02 March 2017
Author Helen Ellis has many strings to her bow, novelist, World Tour poker player and (previously anonymous) social commentator on Twitter. Her latest book, American Housewife is based on her successful Twitter account of the same name.
It is a collection of 12 short stories which focus on a range of eccentric characters: two tenants in an apartment block who communicate only in increasingly volatile emails, a struggling writer participating in a reality TV show, an anxious wife who fears a customer may seduce her husband, an expert bra-fitter, a woman who helps child beauty pageant queens escape from pushy parents. Each story casts light and shade on different aspects of female frustration, anger, and sometimes madness. And it’s funny. Margaret Atwood said it’s the book that has made her cackle the most this year. A fitting endorsement from the author of many dark portraits of female psyche in the 1980s.
As a poker player, Ellis has likened writing a novel “the same kind of hubris as walking into a room of 100 poker-playing men and thinking, ‘I’m going to outlast all of you.’” Poker is usually a career picked up by men, but Ellis is a prime example that more women are making it as poker players. And she certainly has outlasted a few men on the circuit – in 2012 she played at the World Poker Tour, made the top three tables and took home about $17k.

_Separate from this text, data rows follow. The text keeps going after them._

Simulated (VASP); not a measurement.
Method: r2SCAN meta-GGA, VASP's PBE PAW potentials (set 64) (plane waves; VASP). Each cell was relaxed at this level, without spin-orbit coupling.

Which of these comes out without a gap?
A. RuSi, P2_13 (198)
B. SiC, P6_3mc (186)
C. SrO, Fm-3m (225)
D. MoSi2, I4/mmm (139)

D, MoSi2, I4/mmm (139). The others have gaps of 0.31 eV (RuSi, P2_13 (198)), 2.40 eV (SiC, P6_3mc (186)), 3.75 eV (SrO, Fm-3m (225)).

So, does Ellis represent an evolution in the classic trope of an American housewife – the woman at home, whose desires and frustrations pulse just below the surface of social respectability? Let’s take the first story in her collection, “What I Do All Day”. This is drawn almost entirely from Ellis’ Twitter feed. She explained in a recent interview to the British Guardian: “Reading two years of that stream I saw how it was the story of a weird, happy Mrs. Dalloway, who doesn’t kill herself at the end. I taught myself a new way to write. I find stories now by paying attention to patterns in what I am tweeting. I was tweeting a lot about book clubs, so I wrote a story about that. I tweet about my cats and so that was a story too.” She adds: “I am an old-school lady. I hate to see young women hunched like crows over their telephones in restaurants. A lot of my tweets are addressed to such young ladies.”
But Ellis’s portrait of femininity in 2017 is far from old school. For instance, in the first story she writes: “Inspired by Beyoncé, I stallion-walk to the toaster… I weep because I am lucky enough to have a drawer just for glitter. I shred cheese. I berate a pickle jar. I pump the salad spinner like a CPR dummy.”
Later, in “Hello! Welcome to Book Club”, Ellis portrays a complicated group of Alpha women who are connected by their enormous wealth… and, we later discover, by their fertility issues. Meanwhile, later stories follow even more identifiable tropes of the “modern” American woman. The narrator in “How to Be a Patron of the Arts”, is a self-doubting writer, who has convinced herself she is a failure. But Ellis isn’t interested in exploring whether or not that is true – instead asking whether the character will ever come to terms with herself and her life.
And it is that which marks Ellis’s work as an evolution in the tradition of feminist writing. She is less concerned with matters of external equality and the position of women in society – and more concerned with the internal issues of self-acceptance, self-worth and self-positioning of “housewives”.
This masterful book reveals more about ourselves than you might bargain for. As a female reader, one moment you’ll be laughing at a character, before suddenly recognizing yourself in her. It’s dark, comic, and all-round excellent.